Litigation declining, market stability increasing
Lawsuits against property insurance companies writing Florida polices fell 23% in 2024 from the year prior, the lowest since 2018, as some companies have filed for rate decreases in the aftermath of the 2019-2023 insurance reforms. That’s the finding of the Florida Office of Insurance Regulation’s (OIR) latest Property Insurance Stability Report, released last week. This report, mandated by the Legislature, provides insights into litigation practices, market distribution, profitability, premiums, reinsurance availability, and regulatory actions within the state’s property insurance sector.
The chart below shows the number of lawsuits, as represented by Legal Service of Process Filings (LSOP) in 2024 declined compared to prior years.

Source: Florida Office of Insurance Regulation, January 2025
“One of the primary challenges for Florida’s property market has been the frequency and severity of litigated claims,” according to the report. Although the number of LSOP filings have declined for the second year in a row, the percentage of homeowners claims vs. homeowners claims lawsuits in Florida compared to the rest of the U.S. remains out of kilter – and is actually growing worse. The chart below shows that despite a decrease in the percentage of Florida claims in 2023 (9.73%), the percentage of Florida lawsuits actually increased from the prior year (to 71.46%).

Source: Florida Office of Insurance Regulation
Litigation Practices and Outcomes
Legislative measures in 2019 and 2021 aimed to reduce excessive litigation associated with Assignment of Benefits (AOBs) and other practices. Further measures in 2023 modified “bad faith,” essentially adopted the federal standard for contingency fee multipliers, and repealed Florida’s one-way attorney fee statues. The report indicates that these reforms have begun to impact litigation trends. Pages 5 to 8 show litigation trends heading in the right direction, meaning consumers are no longer being duped into believing an attorney is the best route to solve a claims dispute, with the aim of that lawsuit so attorneys could charge fees.
Market Distribution
As of the third quarter of 2024, the distribution of policies is as follows:
- Homeowners Multi-Peril Policies:
- Voluntary Market: 4,123,819 policies (82.6%)

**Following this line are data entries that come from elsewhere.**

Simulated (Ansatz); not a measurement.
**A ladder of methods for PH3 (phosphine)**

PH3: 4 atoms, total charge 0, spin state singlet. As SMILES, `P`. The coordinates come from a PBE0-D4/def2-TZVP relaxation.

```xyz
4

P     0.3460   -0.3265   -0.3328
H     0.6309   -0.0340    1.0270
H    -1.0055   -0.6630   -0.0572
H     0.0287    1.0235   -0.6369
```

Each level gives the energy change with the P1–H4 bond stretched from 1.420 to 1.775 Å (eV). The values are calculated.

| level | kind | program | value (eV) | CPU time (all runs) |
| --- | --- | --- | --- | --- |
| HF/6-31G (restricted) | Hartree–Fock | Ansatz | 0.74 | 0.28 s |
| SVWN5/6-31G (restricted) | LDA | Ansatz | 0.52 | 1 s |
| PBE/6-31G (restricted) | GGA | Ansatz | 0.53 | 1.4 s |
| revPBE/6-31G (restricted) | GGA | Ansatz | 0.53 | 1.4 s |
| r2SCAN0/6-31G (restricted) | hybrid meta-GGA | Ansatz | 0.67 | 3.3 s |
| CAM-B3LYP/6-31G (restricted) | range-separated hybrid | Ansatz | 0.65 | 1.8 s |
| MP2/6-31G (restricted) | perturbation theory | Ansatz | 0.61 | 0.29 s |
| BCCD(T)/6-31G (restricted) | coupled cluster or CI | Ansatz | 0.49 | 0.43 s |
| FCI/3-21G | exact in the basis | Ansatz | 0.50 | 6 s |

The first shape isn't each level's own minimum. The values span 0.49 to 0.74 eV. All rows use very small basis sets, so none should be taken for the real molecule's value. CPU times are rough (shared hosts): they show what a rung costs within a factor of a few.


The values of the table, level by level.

- Citizens Property Insurance Corporation: 868,282 policies (17.4%)
- Condominium Unit Owners Multi-Peril Policies:
- Voluntary Market: 843,402 policies (91.2%)
- Citizens: 81,064 policies (8.8%)
These figures exclude surplus lines policies.
Premiums
Average premiums for homeowners’ and condominium unit owners’ insurance vary across Florida’s 67 counties, with averages are based on data reported as of September 30, 2024. For example:
- Homeowners Insurance:
- Alachua County: $2,451
- Broward County: $6,290
- Leon County: $2,092
- Condominium Unit Owners Insurance:
- Alachua County: $1,053
- Broward County: $2,015
- Leon County: $1,010
The report highlights that recent legislative reforms have positively impacted the property insurance market for consumers, with a slight downward trend in rate filings for 2024. Notably, 32 companies filed for a zero percent increase, and at least 17 companies filed for rate decreases to take effect in 2024.
Regulatory Actions
Between July 1, 2024, and December 11, 2024, 12 insurers were referred to the Insurer Stability Unit for enhanced monitoring due to various concerns, including financial stability and market conduct. However, none of these referrals were deemed appropriate for enhanced monitoring upon further review.
The January 2025 Property Insurance Stability Report indicates that legislative reforms have begun to stabilize Florida’s property insurance market, with positive trends in litigation reduction, market distribution, profitability, and premium rates. Ongoing monitoring and regulatory actions by the OIR aim to maintain and enhance this stability.